The Only Honest Guide to Web Search in Ollama
Every other tutorial gets this wrong. Here's what actually works.
I wanted to add web search to my local Ollama setup. I found a Medium article
that looked promising. It used DuckDuckGo's free API. I followed it exactly.
It returned empty results. Every time. For every query.
So I spent two days testing every approach on a real Debian 13 server with
Ollama 0.18.2. This is what I found.
First: The DuckDuckGo Lie
Every tutorial recommends this:
response = requests.get(
"https://api.duckduckgo.com/",
params={"q": query, "format": "json"}
)
Here's what it actually returns:
{
"Abstract": "",
"AbstractText": "",
"RelatedTopics": [],
"Results": []
}
Empty. I verified it with curl:
curl "https://api.duckduckgo.com/?q=ollama+latest+version&format=json&no_html=1"
The meta section reveals why — it's a test endpoint in "development" state,
marked offline. DuckDuckGo's free API is not a real search API.
What Actually Works
After testing every option, here's the honest comparison:
| Backend | API Key | Real Results | Private | Cost |
|---|---|---|---|---|
| DuckDuckGo free API | ❌ | ❌ Empty | ✅ | Free |
| SearXNG self-hosted | ❌ | ✅ | ✅ Full | Free |
| Google Custom Search | ✅ | ✅ Excellent | ❌ | 100/day free |
| Bing Search API | ✅ | ✅ | ❌ | 1000/month free |
| OpenClaw built-in | ❌ | ✅ | ⚠️ | Free |
Winner: SearXNG. Self-hosted, private, no API key, real results from
multiple engines simultaneously.
The Timeout Problem Nobody Mentions
The second mistake most tutorials make: no streaming.
# This will timeout on any real query
response = requests.post(OLLAMA_API, json=payload, timeout=60)
Ollama needs time to think, search, and generate. 60 seconds isn't enough.
The solution is streaming — you start receiving output immediately:
with requests.post(OLLAMA_API, json=payload, stream=True) as response:
for line in response.iter_lines():
chunk = json.loads(line)
content = chunk.get("message", {}).get("content", "")
if content:
print(content, end="", flush=True)
No timeout. Real-time output. Works every time.

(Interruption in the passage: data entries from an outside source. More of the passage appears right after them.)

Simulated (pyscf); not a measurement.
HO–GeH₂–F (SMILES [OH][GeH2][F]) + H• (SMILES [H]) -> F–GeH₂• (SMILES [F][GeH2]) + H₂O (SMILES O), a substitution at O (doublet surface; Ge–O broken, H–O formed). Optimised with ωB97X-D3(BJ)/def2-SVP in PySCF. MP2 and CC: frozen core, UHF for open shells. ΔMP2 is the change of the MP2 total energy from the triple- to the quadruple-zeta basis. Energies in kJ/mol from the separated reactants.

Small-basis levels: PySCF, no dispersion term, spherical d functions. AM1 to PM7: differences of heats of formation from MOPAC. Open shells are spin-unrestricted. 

Which Model Should You Use?
Not all Ollama models support tool calling. Tested on Ollama 0.18.2:
| Model | Tool Calling | Speed on CPU |
|---|---|---|
llama3.1:8B |
✅ Reliable | ~2-5 min |
qwen3:8B |
✅ Excellent | ⚠️ 16+ min* |
mistral-nemo:12b |
⚠️ Moderate | ~3-7 min |
deepseek-r1:14b |
⚠️ Limited | Very slow |
qwen3 enables extended reasoning (thinking mode) by default. On a CPU-only
server this caused a **16-minute hang* for a simple web search query, consuming
21GB RAM. On a GPU it's the best choice. On CPU, use llama3.1.
Setting Up SearXNG
# Start SearXNG
docker run -d \
--name searxng \
--restart always \
-p 8080:8080 \
-e BASE_URL=http://localhost:8080 \
searxng/searxng:latest
SearXNG needs JSON format enabled — it's off by default:
docker cp searxng:/etc/searxng/settings.yml ./settings.yml
Add to the search: section:
search:
formats:
- html
- json
server:
limiter: false
Restart with config mounted:
docker stop searxng && docker rm searxng
docker run -d --name searxng --restart always \
-p 8080:8080 \
-e BASE_URL=http://localhost:8080 \
-v $(pwd)/settings.yml:/etc/searxng/settings.yml \
searxng/searxng:latest
Verify:
curl "http://localhost:8080/search?q=ollama&format=json" | jq .results[0].title
The Working Python Example
import json, requests, sys
OLLAMA_API = "http://localhost:11434/api/chat"
SEARXNG_URL = "http://localhost:8080/search"
MODEL = "llama3.1:latest"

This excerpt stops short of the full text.